Successfully mimics the style and feel of 19th century gothic novels,
This review is from: Darker Still: A Novel of Magic Most Foul (Paperback)
I enjoyed this book a lot and I think if you are a fan of 19th century gothic fiction, you will, too. Leanna Renee Hieber's book deftly mimics the style and feel (and some of the plot) of these novels, to create Darker Still and the end result won me over. It's melodramatic and a little bit silly, but so are the books it's aping and Hieber employs enough knowingness and humour to make it work well.
Natalie is a charming heroine. She's a mute, which does the twin jobs of immediately engaging the reader's sympathy and serving as a metaphor for 19th century women being essentially voiceless in society. Natalie's father runs the Metropolitan Museum of Art, which leads Natalie to befriend the wealthy New York doyenne, Mrs Northe, when Mrs Northe purchases a painting of the English Lord Denbury. Lord Denbury is presumed dead, but his painting is astonishingly lifelike and it's not long before Natalie learns its secret: the real Denbury's soul is trapped inside the painting; a demon has taken over his body and is using it to commit murder on the New York streets.

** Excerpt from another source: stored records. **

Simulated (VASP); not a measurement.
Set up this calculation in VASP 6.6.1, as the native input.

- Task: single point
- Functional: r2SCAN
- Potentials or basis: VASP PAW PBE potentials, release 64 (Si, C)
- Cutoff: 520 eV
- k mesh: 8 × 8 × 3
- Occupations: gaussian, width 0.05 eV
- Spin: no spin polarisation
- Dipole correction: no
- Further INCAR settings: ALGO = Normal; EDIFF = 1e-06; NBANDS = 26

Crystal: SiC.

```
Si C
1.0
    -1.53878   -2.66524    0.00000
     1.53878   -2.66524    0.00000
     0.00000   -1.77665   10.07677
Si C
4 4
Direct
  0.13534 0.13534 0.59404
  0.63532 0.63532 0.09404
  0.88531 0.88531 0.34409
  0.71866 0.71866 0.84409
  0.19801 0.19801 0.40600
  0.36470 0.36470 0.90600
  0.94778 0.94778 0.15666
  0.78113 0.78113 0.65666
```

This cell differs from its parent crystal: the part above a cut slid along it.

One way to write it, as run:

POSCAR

Natalie and Mrs Northe team up to save Denbury and it's delightful to see Natalie become stronger over the course of the novel and to eventually find her voice. Denbury mainly serves as a vehicle for Natalie to explore all this, and her sexuality, but I did find their scenes together pretty cute, as they struggle between their feelings and keeping propriety. The character of Mrs Northe kept me guessing the entire book as to whether she's really as good as she seems or is secretly sinister and I think my interest in the sequel is pinned on finding out more about Mrs Northe.
And yes, like all YA books nowadays, this is the first in a series. Having finished Darker Still, I have no idea what plot the second book could possibly have, however, I'm sure I will enjoy revisiting Natalie, and the author, again.